After a week of massive air attacks, the two-pronged offensive by US army and marine units launched on April 1 quickly pushed through the Iraqi Republican Guard divisions and regular army units defending the southern approaches to Baghdad. According to CNN, MSNBC and Fox television broadcasts throughout Thursday, April 3, US armoured columns have advanced into the outskirts of Iraq’s capital and are engaging Iraqi defenders around the Saddam Hussein International Airport. The city’s power has been cut off and it is under sustained bombardment from US aircraft and artillery.
Amid the shameless celebration by the US media of the American assault, it is necessary to call things by their right name. What is unfolding in Iraq is a slaughter. It is one of history’s most unequal military conflicts. The US and British invasion forces are utilising their unchallenged control of the air and overwhelming technical supremacy to rain down death on Iraqi troops.

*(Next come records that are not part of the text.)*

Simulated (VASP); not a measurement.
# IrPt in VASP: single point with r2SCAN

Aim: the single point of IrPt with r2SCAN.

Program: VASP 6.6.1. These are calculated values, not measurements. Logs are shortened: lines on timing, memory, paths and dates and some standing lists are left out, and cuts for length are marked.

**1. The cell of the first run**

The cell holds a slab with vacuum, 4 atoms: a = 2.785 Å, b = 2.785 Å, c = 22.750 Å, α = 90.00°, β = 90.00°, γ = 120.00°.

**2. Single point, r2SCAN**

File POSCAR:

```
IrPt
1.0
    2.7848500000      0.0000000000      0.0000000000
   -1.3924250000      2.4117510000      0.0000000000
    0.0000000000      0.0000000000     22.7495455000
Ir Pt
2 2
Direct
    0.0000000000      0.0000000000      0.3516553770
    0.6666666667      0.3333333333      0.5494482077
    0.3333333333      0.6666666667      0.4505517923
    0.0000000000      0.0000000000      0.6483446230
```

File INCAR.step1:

Harlan Ullman, one of the authors of the US “shock and awe” policy of physically and psychologically crushing any enemy of US imperialism, gloated to the April 3 New York Post: “To appreciate why we’re making such progress, you have to understand the extraordinary advantages our forces have over the Iraqis. It’s a matter of overwhelming might. Our air power is unstoppable. And our ground power has massive capability to destroy the enemy with minimum losses to us.”
US and British bombers and fighters are flying more than 1,000 sorties over Iraq per day. The majority of air strikes over the past week have targeted the defensive positions of Iraqi Republican Guard units south of Baghdad. The US has kept 150 strike jets in the air continuously to enable constant “opportunity” attacks on any attempt by Iraqi soldiers to re-deploy, re-supply or retreat.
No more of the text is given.